“I bet going there really made you appreciate life in America,” a man from my church said. I was 17 years old and had just returned from a mission trip to Belize. I paused for a moment and then told him, “No.” How could I be happy living in the land of opportunity when I had just seen a child dying of malnutrition in a village in Belize?

It was during that short trip that an elderly woman cooked for me in her hut. She proudly rolled tortillas, using a rock as a rolling pin, and then placed the tortillas in a skillet over an open fire. Smiling, she urged me to eat the tortilla, and I felt guilty. I didn’t know what it was like to truly be hungry. She did. Yet she also knew the importance of giving.

Before that trip, I was blissfully unaware of what it was really like for people to live in a developing country. Sure, I had seen the infomercials and television shows depicting grass huts and barefoot children, but I hadn’t seen it with my own eyes until that trip. Returning to the United States was difficult for me. Something just didn’t seem fair.

And it still doesn’t. Last Tuesday, I was flying over the Caribbean on my way back to the U.S. after backpacking through Guatemala. I was writing in my journal about poverty, and about the contrasting plethora of fast food restaurants in America. Little did I know, the poorest nation in the Western Hemisphere was being jostled around by a magnitude 7 quake right below our airplane.
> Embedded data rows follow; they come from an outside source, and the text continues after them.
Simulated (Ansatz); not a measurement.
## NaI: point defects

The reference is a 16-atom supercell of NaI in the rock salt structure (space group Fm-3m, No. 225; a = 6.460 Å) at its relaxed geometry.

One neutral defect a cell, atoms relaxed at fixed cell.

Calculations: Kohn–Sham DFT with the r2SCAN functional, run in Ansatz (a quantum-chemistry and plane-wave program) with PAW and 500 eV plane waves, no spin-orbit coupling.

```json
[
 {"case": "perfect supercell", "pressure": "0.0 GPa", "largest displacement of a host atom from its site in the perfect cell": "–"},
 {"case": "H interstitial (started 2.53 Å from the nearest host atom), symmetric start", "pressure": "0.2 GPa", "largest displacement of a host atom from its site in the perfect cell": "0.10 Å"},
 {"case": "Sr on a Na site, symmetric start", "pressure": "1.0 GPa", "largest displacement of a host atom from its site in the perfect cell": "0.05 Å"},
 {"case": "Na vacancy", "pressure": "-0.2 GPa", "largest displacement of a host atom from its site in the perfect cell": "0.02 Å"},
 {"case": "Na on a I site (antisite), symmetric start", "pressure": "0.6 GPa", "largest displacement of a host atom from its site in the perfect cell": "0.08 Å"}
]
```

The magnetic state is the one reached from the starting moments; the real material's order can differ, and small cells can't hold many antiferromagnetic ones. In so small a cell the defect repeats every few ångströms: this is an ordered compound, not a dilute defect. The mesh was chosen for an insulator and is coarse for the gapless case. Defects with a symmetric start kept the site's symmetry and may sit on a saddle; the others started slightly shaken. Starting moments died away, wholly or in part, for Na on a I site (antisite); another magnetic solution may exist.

It wasn’t until the next day that we learned of the devastation in Haiti. Immediately, I thought of the children who would be orphaned, some left to live on the street because of this natural disaster. My heart ached for them.

According to an article released by Associated Press Tuesday, tens of thousands of childen were orphaned because of the earthquake.

As someone who was adopted, children in group homes and foster homes are especially dear to my heart. I have visited and/or volunteered in orphanages in Belize, Ghana and most recently in Guatemala. Just a week before this, in an orphanage in Rio Dulce, I realized something about the American perception of the word “orphanage.” Perhaps Hollywood is to blame, once again, for distorting a bitter reality. With movies and plays like Annie, most people are led to believe that orphans are children with no living relatives. This, however, is often not the case. Poverty is the main reason why children are left in orphanages. And corruption is oftentimes what keeps them there.

The situation in Haiti is different, however. These are children who now have no living relatives. According to the article, thousands of children are sleeping in Port-au-Prince parks and forages, trying to find whatever they can sell for food.

Today I was pleased to hear that some children from an orphanage in Port-au-Prince were taken to Pennsylvania for speedy adoptions. The majority of them were in the final stages of their adoptions, and the earthquake pushed them to speed it up. At the orphanage I visited in in Rio Dulce, one recently adopted child had to wait six years before being able to go home with his new family.

I found long waits common in Ghana as well. A volunteer at the Peace and Love Orphanage was overlooking her soon-to-be little brother because the process was taking too long. Social welfare groups were making random visits to her parents house in the U.K., making sure they were fit parents, and that the cupboards had child-safety features. Meanwhile, their almost-son was waddling around barefoot in an orphanage that oftentimes went without diapers, formula, nutritious food, etc.

In general, the developed world, though well intentioned, tends to cover up the problem with donations. While these are absolutely necessary to the survival of many orphanages, reform is what is truly needed at the core of the problem.

It’s difficult to visit an orphanage filled with children who will never know what it’s like to have a family. And it’s even more difficult to understand why we would not try harder to change the lives of the children who hold the future of our world in their hands.